The Frac’ing Truth

Land and business owners in Broome County, New York filed a lawsuit to lift a two-year ban on oil and gas drilling. They would like to benefit from the creation of jobs and prosperity. So would the members of two landowners’ coalitions representing over 1300 families who own a combined 31,000 acres. Lifting the ban would restore their right as property owners to develop their land as they see fit.

Meanwhile, in what could only be described as a comedy of errors, a North Carolina Democratic senator accidentally voted in favor of a bill which would begin the process of allowing hydraulic fracturing to occur by as early as 2014 . Representative Carney’s inability to pick between a red or green button has the benefit of allowing North Carolinians the opportunity to utilize an advanced technology developed and fined-tuned over the past 60 years by brilliant scientists and engineers. It is a technology now revolutionizing oil and gas production.

In North Dakota, a state with a 3% unemployment rate, the labor shortage is so great that businesses are now employing international students here on four-month work and travel visas. While many states have from 6-10% unemployment rates and are eagerly looking for government bail-outs and stimulus packages, North Dakota has benefited from the ultimate stimulus, high degrees of economic freedom. Unfortunately but unsurprisingly, the State Department is now “looking into” this situation. U.S. business owners, desperate for employees, should be allowed to employ these willing people.

Although hydraulic fracturing has been around for over 60 years, as evident from the articles above, some people are just now hearing about it, and some of them want it stopped. It’s become a loud and public conflict. The safety of ground water is purportedly the main concern. These entrenched pressure groups are wielding the power of government to enact wide-spread bans, moratoriums and costly legislation, which is destroying jobs and raising energy costs.

To understand how big a threat these anti-fracturing groups are, we need to understand the magnitude of the role that hydraulic fracturing plays in U.S. energy production. The uninformed hold signs that say “Stop Fracking,” yet few have an answer for the fact that 1.2 million hydraulically fractured wells have not yielded a single documented case of well water contamination. This is not information from an oil and gas sector annual report. This is the opinion among the regulators who oversee the industry. Not one contaminated aquifer.  Propaganda pieces like the oft-quoted “Gasland” have protesters screeching falsehoods. Reality, apparently, cannot dissuade them to leave behind their hatred of the oil industry and fear of technology. But it’s important for the rest of us to understand what a ban would look like.

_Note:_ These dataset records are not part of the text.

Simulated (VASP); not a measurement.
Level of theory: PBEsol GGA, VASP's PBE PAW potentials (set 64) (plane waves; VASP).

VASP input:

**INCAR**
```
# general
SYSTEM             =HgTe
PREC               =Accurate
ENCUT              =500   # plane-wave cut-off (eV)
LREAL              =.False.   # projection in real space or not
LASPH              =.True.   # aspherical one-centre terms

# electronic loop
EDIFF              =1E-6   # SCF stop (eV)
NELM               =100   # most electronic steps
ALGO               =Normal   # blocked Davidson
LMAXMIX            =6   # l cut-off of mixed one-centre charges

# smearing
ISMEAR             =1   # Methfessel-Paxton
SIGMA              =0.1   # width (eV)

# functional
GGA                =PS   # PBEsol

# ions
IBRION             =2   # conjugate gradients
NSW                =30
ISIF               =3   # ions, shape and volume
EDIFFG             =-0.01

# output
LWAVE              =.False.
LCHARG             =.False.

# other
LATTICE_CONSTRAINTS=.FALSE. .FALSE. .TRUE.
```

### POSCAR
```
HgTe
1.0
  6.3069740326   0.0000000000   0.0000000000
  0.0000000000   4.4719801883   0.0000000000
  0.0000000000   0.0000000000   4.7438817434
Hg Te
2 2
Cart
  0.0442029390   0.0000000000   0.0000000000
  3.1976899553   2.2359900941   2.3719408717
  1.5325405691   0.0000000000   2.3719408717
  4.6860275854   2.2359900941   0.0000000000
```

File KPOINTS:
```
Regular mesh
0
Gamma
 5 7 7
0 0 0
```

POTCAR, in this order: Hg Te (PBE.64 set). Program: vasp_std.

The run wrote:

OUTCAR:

Historically the primary role of hydraulic fracturing was to open up tiny fractures in vertical gas wells liberating volumes of gas that would not flow otherwise. The other main use of the technology was to re-complete wells which were old and dying, stimulating them by opening new fractures within the rock and bypassing any damaged areas that inhibited flow. The National Petroleum Council estimates that 60-80% of U.S. wells will need to be re-fractured to re-invigorate them to economic levels.

Let’s think about that for a second, roughly 60% of U.S. total energy consumption is from oil and gas. Energy is the fundamental resource necessary for human life. In order for humans to live, they must act to bring values into their life. In order to act and produce values they must have energy. Hydraulic fracturing re-invigorates from 60-80% of the wells that produce this energy for us. Without it, these wells would die, just like without energy to convert into production, humans die.

This 60-year-old technology is now causing headlines because it has been used for yet another life-giving use. It no longer primarily restores life to dying wells but–with selective application within horizontal well bores–has now made previously unproductive, dead formations bear an enormous amount of energy. Historically, tight rocks and shales could not be made to yield hydrocarbons; however, recent advancements in hydraulic fracturing has turned these barren formations into world class oil reservoirs like the Eagle Ford Shale.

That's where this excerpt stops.